With its boxy look and black-and-white screen, the basic cell phone may seem quaint in our app-fueled world of smartphones. But with its ordinary texting function, it has the power to help billions of the world’s poor through a new trend in “mobile money,” or instant cash transfers made by cell phones.
In the 2009 edition of Index of Global Philanthropy and Remittances, the Center for Global Prosperity reported about the economic potential of mobile money in facilitating remittances in countries such as Kenya and Zimbabwe (See “Phoning Money Home”). Mobile money allows the poor—who often find traditional banking to be too expensive or inaccessible—to use financial services such as transferring cash, making deposits and paying bills or salaries.
Mobile money has recently taken off as a development tool because of the blistering growth of cell phone usage: there are currently 5 billion cell phone users in the world, up from 3.3 billion—or one cell phone for every two people in the world—at the end of 2007. Research from London Business School showed that an extra 10 cell phones per 100 people can increase GDP per capita by 0.6 points in developing countries. Mobile money has caught the attention of the U.S. State Department, which on August 2 held a conference highlighting the uses, challenges and potential for the cell phone service. Maria Otero, Under Secretary for Democracy and Global Affairs described two development policy concepts for the United States: using technology and innovative tools to develop nations, and ensuring financial inclusion through banking systems that offer a variety of services that reach everyone.

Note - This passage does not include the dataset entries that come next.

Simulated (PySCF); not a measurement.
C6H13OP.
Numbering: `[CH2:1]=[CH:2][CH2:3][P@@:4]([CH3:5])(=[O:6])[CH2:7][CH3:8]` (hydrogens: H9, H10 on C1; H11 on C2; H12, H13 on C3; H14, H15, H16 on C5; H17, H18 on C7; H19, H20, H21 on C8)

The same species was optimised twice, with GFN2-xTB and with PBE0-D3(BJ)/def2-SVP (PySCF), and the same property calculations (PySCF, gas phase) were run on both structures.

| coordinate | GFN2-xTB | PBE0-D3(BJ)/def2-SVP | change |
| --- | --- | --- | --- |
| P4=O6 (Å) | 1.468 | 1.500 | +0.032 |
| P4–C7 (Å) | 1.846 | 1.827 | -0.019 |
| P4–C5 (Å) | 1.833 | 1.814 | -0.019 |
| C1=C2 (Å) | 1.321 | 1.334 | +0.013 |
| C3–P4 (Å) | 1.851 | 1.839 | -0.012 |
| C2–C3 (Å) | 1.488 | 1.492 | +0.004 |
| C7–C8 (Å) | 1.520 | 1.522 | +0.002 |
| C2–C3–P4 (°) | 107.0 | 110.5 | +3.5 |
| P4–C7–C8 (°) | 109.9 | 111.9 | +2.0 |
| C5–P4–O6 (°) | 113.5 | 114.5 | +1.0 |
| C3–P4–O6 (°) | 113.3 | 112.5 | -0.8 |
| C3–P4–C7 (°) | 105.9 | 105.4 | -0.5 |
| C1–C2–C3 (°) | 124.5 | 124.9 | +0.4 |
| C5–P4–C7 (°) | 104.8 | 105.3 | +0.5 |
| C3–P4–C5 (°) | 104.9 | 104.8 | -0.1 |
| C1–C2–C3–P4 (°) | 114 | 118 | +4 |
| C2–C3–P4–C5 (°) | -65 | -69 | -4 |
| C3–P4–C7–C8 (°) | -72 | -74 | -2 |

“At the nexus of these two concepts is mobile money,” Otero said. “By 2012, 1.7 billion low-income people will have cell phones. This trend alone has changed the course of human development.”
A simple way mobile money can grease an economy is by cutting down on wasted time, as in the case of the Yoban’tel bill pay service offered in Senegal, according to tech entrepreneur Carol Realini. Yoban’tel is focusing on bill pay, because, for example, it takes three days for Senegalese to pay their water bills: one day to travel to the billing site; one day to line up—starting at 6 a.m.; and one day to travel home.
In Afghanistan, the advent of mobile money had a serendipitous side effect: an apparent drop in corruption. Roshan, the largest mobile phone provider in Afghanistan, recently began issuing salary payments through its M-Paisa phone service to the Afghan police force, making all transactions “logged and fully traceable,” said Shainoor Khoja, director of corporate affairs. Between 10 to 15 percent of the money had previously been disappearing into “ghost accounts” that were not linked to real policemen. After the payment service launched, Khoja said, “we had police calling us and thanking us for the 30 percent pay rise.” Despite several good news stories, mobile money nevertheless faces challenges to being scaled up. One is that it can be time-consuming to combine banking with mobile phone services in the regulatory environments of several countries. Crucial to the widespread success of mobile money, Realini noted, will be the adoption of national identity cards in countries, and through low-cost low-tech mobile provider models that reach more of the population.